Slight increase in taxation of Retiree Expats

The local tax office, Belastingdienst Caribisch Nederlands or BCN, has slightly modified the way expats from the US are taxed. The Double Tax Decree (DTD) applies to exempt pension, IRA and Social Security payments received from the US to the extent they are taxed by the US. However only 85% of Social Security is potentially taxable in the US. The remaining 15% is never subject to US tax. And some pension payments have a difference between the taxable amount and the amount received. This usually shows up on Box 1 and Box 2 of the Form 1099-R. To the extent the US does not tax a payment, there will be no offset by the DTD.

The calculation is based on a ratio of (1) income subject to double tax divided by (2) the total gross income less the $280 fixed deduction times (3) the income tax on the gross income after subtracting the tax free amount (in 2016 this is $11,908 plus the elderly allowance of $1,347 if over retirement age.) The "income tax" in (3) does not include the portion which is premiums; for retirees over retirement age that is the Health Insurance Premium, which is a maximum of $153 in 2016.

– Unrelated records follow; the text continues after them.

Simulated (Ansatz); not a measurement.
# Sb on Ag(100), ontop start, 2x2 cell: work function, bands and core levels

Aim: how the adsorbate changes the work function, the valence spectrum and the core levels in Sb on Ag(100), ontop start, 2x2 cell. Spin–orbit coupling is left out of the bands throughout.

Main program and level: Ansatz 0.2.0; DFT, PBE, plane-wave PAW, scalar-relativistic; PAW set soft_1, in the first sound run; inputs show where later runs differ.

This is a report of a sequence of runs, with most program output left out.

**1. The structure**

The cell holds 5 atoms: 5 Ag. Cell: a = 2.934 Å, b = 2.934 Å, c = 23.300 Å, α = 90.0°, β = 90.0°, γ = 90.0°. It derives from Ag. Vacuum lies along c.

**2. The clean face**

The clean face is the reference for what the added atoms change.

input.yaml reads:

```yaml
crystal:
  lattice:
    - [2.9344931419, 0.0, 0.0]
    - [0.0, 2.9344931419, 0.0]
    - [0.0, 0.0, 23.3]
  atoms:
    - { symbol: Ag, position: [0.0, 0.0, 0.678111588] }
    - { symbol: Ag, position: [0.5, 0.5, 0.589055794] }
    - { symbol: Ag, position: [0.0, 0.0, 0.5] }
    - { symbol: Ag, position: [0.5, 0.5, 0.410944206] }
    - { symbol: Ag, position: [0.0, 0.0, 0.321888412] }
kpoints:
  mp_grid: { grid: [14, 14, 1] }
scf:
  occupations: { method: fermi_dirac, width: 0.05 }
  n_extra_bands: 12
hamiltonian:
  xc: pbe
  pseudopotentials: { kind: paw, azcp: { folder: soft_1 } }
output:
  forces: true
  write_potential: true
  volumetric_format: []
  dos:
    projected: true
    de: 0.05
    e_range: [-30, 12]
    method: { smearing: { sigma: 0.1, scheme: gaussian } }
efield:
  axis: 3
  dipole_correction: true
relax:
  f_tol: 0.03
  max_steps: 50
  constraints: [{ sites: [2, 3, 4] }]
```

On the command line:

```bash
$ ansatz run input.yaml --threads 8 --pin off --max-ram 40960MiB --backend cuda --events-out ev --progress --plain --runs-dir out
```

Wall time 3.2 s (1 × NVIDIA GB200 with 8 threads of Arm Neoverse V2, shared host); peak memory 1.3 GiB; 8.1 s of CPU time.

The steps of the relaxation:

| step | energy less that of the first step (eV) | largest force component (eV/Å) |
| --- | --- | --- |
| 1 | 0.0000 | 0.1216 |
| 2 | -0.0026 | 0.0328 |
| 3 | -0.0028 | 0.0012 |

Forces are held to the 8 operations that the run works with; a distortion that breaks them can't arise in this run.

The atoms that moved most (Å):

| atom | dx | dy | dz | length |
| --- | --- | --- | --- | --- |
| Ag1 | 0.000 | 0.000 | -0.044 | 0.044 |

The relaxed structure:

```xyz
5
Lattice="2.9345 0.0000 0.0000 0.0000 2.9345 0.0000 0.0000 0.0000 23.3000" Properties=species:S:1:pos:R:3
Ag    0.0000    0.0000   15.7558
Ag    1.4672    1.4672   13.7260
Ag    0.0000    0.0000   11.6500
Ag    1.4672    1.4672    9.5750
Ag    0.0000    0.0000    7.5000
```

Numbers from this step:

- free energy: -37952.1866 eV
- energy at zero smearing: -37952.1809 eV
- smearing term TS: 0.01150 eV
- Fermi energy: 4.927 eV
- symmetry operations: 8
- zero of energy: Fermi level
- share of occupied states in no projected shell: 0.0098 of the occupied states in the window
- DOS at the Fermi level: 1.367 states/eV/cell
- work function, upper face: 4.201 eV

So to compute the proper tax and report correctly, the BCN now requires a copy of the first two pages of your 1040 to be attached to the Bonaire tax form. It's also best to include supporting schedules, 1099's and K-1's if needed to explain where the amounts come from, especially if some items are not taxable here (such as rental income) or if you file a joint US return.

The net result varies depending on your income but in effect the income not taxed by the US is subject to about a 30% tax. If you have this situation, remember the foreign tax paid is a deduction on your Schedule A in the US. It cannot be claimed as a credit on Form 1116.

There is a quite different calculation in the case of dividends and interest income, too complicated to explain here.